Photo: Adam EdwardsMy husband, Adam, and I have many traits in common: our biracial heritage; left-handedness; a penchant for public transportation; and, perhaps most significantly, a deep, irrational (OK, borderline scary) passion for our hometowns. As I’ve mentioned, my city of origin is Seattle. His is Detroit.
I know what’s coming, believe me. As a Motown booster by marriage, I’ve heard every joke and disparaging remark there is to hear about Detroit, frequently from people who’ve never set foot in the city. The remarks don’t accomplish much, since, like everyone else who hasn’t been living under a rock, I am very aware of Detroit’s challenges. (I assume most Grist readers live above ground, so I’ll spare you the rundown.)
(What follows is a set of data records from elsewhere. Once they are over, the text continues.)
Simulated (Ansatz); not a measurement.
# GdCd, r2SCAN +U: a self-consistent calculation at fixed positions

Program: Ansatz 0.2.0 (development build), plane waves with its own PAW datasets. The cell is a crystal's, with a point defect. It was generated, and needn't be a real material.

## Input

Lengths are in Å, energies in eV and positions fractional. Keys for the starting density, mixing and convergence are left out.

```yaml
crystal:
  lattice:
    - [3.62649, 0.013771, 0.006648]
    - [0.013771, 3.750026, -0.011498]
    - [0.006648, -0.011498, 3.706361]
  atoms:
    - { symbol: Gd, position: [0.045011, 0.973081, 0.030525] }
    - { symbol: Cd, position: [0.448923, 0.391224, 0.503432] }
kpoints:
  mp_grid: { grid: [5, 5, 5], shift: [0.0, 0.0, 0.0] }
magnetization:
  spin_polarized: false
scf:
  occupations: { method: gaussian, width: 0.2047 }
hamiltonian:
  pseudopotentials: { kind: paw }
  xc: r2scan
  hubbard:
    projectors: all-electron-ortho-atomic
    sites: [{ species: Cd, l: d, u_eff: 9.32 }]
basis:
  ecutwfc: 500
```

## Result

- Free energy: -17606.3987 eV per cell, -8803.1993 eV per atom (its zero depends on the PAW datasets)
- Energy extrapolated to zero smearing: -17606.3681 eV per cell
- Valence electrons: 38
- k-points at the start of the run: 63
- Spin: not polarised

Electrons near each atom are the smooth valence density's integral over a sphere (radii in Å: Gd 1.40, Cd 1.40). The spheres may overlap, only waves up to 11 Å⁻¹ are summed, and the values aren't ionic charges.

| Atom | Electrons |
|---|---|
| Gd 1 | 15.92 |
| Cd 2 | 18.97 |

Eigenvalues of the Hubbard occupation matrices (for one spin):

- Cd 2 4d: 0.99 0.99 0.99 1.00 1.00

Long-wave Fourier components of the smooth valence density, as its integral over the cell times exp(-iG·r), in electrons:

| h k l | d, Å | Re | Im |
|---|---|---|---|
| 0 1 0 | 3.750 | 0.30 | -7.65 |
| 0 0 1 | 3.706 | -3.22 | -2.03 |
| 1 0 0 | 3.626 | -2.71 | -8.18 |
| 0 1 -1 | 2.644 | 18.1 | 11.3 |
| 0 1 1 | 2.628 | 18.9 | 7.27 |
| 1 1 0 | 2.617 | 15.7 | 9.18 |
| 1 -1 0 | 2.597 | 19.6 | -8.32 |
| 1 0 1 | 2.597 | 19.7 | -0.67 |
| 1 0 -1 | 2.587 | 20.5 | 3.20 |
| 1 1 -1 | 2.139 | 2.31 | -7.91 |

New(ish) Mayor Dave Bing has said that Detroit won’t recover if it can’t attract and retain middle-class families. Unfortunately, the city isn’t especially well positioned to do that. By almost every official measure, from employment to crime to education to transportation, Detroit falls short in the livability department.
There are smart, committed people working on these issues, but it’s safe to say that Detroit hasn’t topped any recent “best places to raise a family” lists. (It has, however, bottomed at least one.) And yet, there are a surprising number of people who are choosing to raise their children there. Some are transplants attracted by low-cost housing. Some are visionaries who want to build a business or make a difference. Many, like Free Press columnist Stephen Henderson, are Detroit natives who love the city and want to be a part of its transition. This is what he wrote back in 2007:
But I’m back anyway, in the ‘D’ as they now say, and my best alibi is that it’s for matters of heart more than soundness of mind … My memories here have an almost tactile intensity, and they define the contours of what I want for my young family.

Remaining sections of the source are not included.